Before my first eclipse, I was always afraid of crowds; growing up watching television in Britain in the 1970s and 1980s was an education in their dangers. The ones on-screen were mostly political demonstrations, rock festivals or riots, and they were framed as things to be feared for the same reason that 19th-century scientists feared eclipses. Crowds made you forget yourself. Dissolving all individual restraint, they coursed with uncontrollable instinct and emotion. This conception of crowds as irrational and contagiously violent entities was the legacy of European theorists like Gustave Le Bon, whose own views were shaped by the political turmoil of late-19th-century France. To him, crowds were barbarous agents of destruction. All this fed into the nervousness I already felt about being in groups of people. I used to spend a lot of time out on my own in woods and fields mostly because I wanted to watch wild animals, which are hard to sneak up on as part of a crowd. But there were more troubling reasons behind my desire to be alone. It’s reassuring to view the world on your own. You can gaze at a landscape and see it peopled by things — trees, clouds, hills and valleys — that have no voice except the ones you give them in your imagination; none can challenge who you are. So often we see solitary contemplation as simply the correct way to engage with nature. But it is always a political act, bringing freedom from the pressures of other minds, other interpretations, other consciousnesses competing with your own.
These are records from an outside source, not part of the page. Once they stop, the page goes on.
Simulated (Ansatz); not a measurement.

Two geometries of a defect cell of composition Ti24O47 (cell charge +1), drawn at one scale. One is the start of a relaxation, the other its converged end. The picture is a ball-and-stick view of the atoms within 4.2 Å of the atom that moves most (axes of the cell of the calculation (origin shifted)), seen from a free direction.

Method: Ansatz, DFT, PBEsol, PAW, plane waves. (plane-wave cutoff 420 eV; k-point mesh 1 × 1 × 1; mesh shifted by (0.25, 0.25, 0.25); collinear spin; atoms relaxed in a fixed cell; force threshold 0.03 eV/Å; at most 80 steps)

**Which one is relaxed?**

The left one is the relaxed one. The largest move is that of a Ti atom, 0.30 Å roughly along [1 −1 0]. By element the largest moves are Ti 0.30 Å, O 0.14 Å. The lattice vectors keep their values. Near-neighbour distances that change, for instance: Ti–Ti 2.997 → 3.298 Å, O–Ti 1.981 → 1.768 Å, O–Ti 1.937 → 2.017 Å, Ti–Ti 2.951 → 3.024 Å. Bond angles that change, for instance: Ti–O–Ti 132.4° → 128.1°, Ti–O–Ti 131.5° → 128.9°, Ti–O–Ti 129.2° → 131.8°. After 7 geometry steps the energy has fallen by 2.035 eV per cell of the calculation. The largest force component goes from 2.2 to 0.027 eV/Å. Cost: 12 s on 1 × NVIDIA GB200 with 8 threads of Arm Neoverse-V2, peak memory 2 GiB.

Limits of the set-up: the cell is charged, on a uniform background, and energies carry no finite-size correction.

Another way to escape social conflict is to make yourself part of a crowd of people who see the world the same way you do and value the same things as you. We’re familiar with the notion that America is a land of rugged individualists, but it turns out that it has a long tradition of sociability when it comes to seeking out the sublime. As the historian David Nye has argued, groups of tourists who traveled to natural sites like the Grand Canyon or to witness awe-inspiring events like space-program launches were engaged in a distinctly American form of secular pilgrimage. Their experience of the sublime supported the idea of American exceptionalism, the marveling crowds newly assured of the singular grandeur and importance of their nation. But the millions of tourists who will flock to this summer’s event won’t see something that time has fashioned from American rock and earth, or something wrought by American ingenuity, but a passing shadow cast across the nation from celestial bodies above.
The event this August has been called the Great American Eclipse, and it seems to me to chime with the country’s current struggles: between reason and unreason, individuality and crowd consciousness, belonging and difference. The most distressing present-day crowds are those whose politics are built from fear and outrage against otherness. They are entities that define themselves by virtue of what they are against. Yet the simple fact about an eclipse crowd is that it cannot work in this way. Confronting something like the absolute, all our differences are moot. When you stand and watch the death of the sun and see it reborn, there can be no them, only us. In Turkey, the crowd around me changed as the eclipse progressed. At first I stood there amid a collection of strangers. Then, after first contact, as the moon began to eat away at the sun, I began to feel I was part of something resembling a religious congregation. During the gloom of second contact, I felt lost and alone, but also completely merged with the crowd that shared my experience — a contradiction rooted in the overwhelming recognition of human mortality the eclipse had provoked. Treading my way across the sand after it was over, I couldn’t stop myself grinning at everyone I passed, and several times exchanged hugs with complete strangers who no longer seemed strangers at all.
On that day, thousands of pairs of eyes had been focused upon a single point in the sky; we shared a vision that made us one. But even when the weather is poor and the sun obscured by clouds, the crowds under an eclipse can work a rare and life-changing magic. Seven years before the event in Turkey, my father and I walked onto a packed beach in Cornwall to witness the first total eclipse to cross Britain in more than 70 years. We found ourselves standing-room among milling tour guides, eclipse chasers, schoolchildren, camera crews, teenagers waving glow sticks, New Age travelers and folks in fancy dress. It was my first eclipse. I was anxious about all the people and still clinging to that sophomoric intuition that a revelation would come only if none of them were there. Depressingly, the sky was thick with clouds; I knew none of us would see anything other than darkness when totality came. But as the light dimmed after second contact, the atmosphere grew electric, and the crowd became suddenly important, a palpable presence in my mind. I felt a fleeting, urgent concern for the safety of everyone around me as the world rolled, and the moon, too, and night slammed down on us. Though I could hardly see a hand held in front of my face, far out across the sea hung clouds tinted the eerie sunset shade of faded photographs of atomic tests, and beyond them clear blue day. Shock, then, and a sense of creeping dread.
And then the revelation came. It wasn’t what I’d expected, for it wasn’t focused up there in the sky, but down here with us all, as the crowds that lined the Atlantic shore raised cameras to commemorate totality, and as they flashed a wave of particulate light crashed along the dark beach and flooded across to the other side of the bay, making the whole coast a glittering field of stars. Each fugitive point of light was a different person. I remember laughing out loud. I’d wanted a solitary revelation, but I was given something else. An overwhelming sense of humanity, and of what it is made — a host of individual lights shining briefly against the oncoming darkness.